Planning Bd. of Marshfield v. Zoning Bd. of Appeals of Pembroke
Decision Date | 16 June 1998 |
Citation | 695 N.E.2d 650,427 Mass. 699 |
Court | United States State Supreme Judicial Court of Massachusetts Supreme Court |
Parties | PLANNING BOARD OF MARSHFIELD v. ZONING BOARD OF APPEALS OF PEMBROKE & another. 1 |
Robert L. Marzelli, Marshfield, for plaintiff.
J. Gavin Cockfield, Boston, for G. Stephen Miers.
Before WILKINS, C.J., and ABRAMS, LYNCH, GREANEY, FRIED, MARSHALL and IRELAND, JJ.
At issue is whether the planning board of one town has standing to obtain judicial review of a decision of the zoning board of an adjacent town. After a bench trial, a judge in the Superior Court affirmed a decision of the zoning board of appeals of Pembroke (zoning board) on the ground that the planning board of Marshfield (planning board) lacked standing to challenge the decision. We granted the planning board's application for direct appellate review. We agree with the judge that Marshfield's planning board did not have standing. Therefore, we conclude, as did the Superior Court judge, that it lacked subject matter jurisdiction. Accordingly, we vacate the judgment and direct that the complaint be dismissed.
We set forth the facts which are not in dispute. The planning board is the municipal board of Marshfield that is concerned with issues of zoning, traffic access, land use planning, and watershed protection in that town. It regularly proposes changes to the Marshfield zoning bylaw to address planning needs identified by it. It is the special permit granting authority under the Marshfield zoning bylaw for the water resource protection district created by that bylaw.
Route 139 is the primary means of access to and egress from Marshfield. Route 3, the principal highway connecting the south shore with the rest of the Commonwealth, divides the town of Pembroke with ninety percent of the town to the west and ten percent to the east. Marshfield lies completely to the east of Route 3 with one access, Route 139, to the principal highway. Development of the small section of Route 139 lying between the Marshfield-Pembroke town line and Route 3 in Pembroke has the potential to affect the concerns addressed by the Marshfield zoning bylaw and will have a greater impact on the health, safety, and general welfare of the inhabitants of Marshfield than on their counterparts in Pembroke.
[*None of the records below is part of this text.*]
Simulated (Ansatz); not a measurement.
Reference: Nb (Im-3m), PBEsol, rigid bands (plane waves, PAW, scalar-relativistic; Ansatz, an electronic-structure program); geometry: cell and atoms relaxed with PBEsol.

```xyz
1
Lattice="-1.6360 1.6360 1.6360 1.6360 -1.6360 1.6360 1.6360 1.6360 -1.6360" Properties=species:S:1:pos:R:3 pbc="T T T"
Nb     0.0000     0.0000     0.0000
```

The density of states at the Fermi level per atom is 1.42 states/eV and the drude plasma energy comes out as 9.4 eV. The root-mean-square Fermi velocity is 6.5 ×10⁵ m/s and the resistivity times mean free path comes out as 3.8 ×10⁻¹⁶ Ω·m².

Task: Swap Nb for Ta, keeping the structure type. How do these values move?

The defendant trustee, G. Stephen Miers, owns a parcel of land located on Route 139 in Pembroke adjacent to Marshfield. 2 Miers proposes building a ten-screen, 1,600-seat cinema complex on this land (project). The portion of Route 139 where the project is proposed is within a few hundred feet of the interchange between that road and Route 3. To develop the project, Miers required a special permit and site plan approval, as well as a variance because the site contains sixty-four fewer parking spaces than are required by the Pembroke zoning bylaw. The zoning board granted the special permit, site plan approval, and variance in the decision that the planning board now seeks to challenge. The planning board has no duties relative to zoning requirements for traffic. The planning board has special permit duties as to uses within a water resource protection district, but water is not an issue in this case. Neither the proposed use nor the lack of parking spaces would affect Marshfield's water supply.
The judge acknowledged the planning board's evidence that the project would affect traffic flowing to and from Marshfield on Route 3 but stated that he found this evidence unconvincing because the planning board's expert failed to do traffic counts or to consider traffic improvements on Route 139. The judge also acknowledged the planning board's claims of traffic "back-up on the site, police officers paid by the theater owner unduly prioritizing theater traffic, and conflict with a signalized intersection," but found no evidence to support these claims. The judge concluded that the planning board had no standing as a "person aggrieved" or as a "municipal officer or board" under G.L. c. 40A, § 17.
The planning board argues that it does have standing as a municipal board within the meaning of the statute. 3 We disagree.
General Laws c. 40A, § 17, provides that "any municipal officer or board may appeal" a decision of a zoning board of appeals without showing that its interests are harmed by the decision. See Harvard Square Defense Fund, Inc. v. Planning Bd. of Cambridge, 27 Mass.App.Ct. 491, 493, 540 N.E.2d 182 (1989). The statute contains no language of limitation and, if taken literally, would appear to sweep very broadly. However, construing the similarly worded predecessor to § 17, we said: Carr v. Board of Appeals of Medford, 334 Mass. 77, 80, 134 N.E.2d 10 (1956). We concluded that the right of appeal was limited to municipal officers who had duties to perform in relation to the building code or zoning. Id. See Planning Bd. of Springfield v. Board of Appeals of Springfield, 338 Mass. 160, 163, 154 N.E.2d 349 (1958) (Springfield ); Planning Bd. of Reading v. Board of Appeals of Reading, 333 Mass. 657, 662, 132 N.E.2d 386 (1956) (Reading ). We continue to be of this view. Section 17, like its predecessor, grants standing only to "municipal officer[s] or board[s]" that have duties to perform in relation to the building code or zoning. Planning boards do have such duties. See Springfield, supra; Reading, supra.
This, however, is not the end of the inquiry. In each of the cases cited above, the plaintiff was a city council member or a planning board in the same municipality as the subject land. We have not yet considered the situation where a planning board challenges a zoning decision governing land in an adjacent town. The planning board, whatever its duties with respect to zoning in Marshfield, has produced no evidence that it has duties with respect to zoning in Pembroke. We think this makes a difference.
The § 17 grant of standing to municipal officers and boards...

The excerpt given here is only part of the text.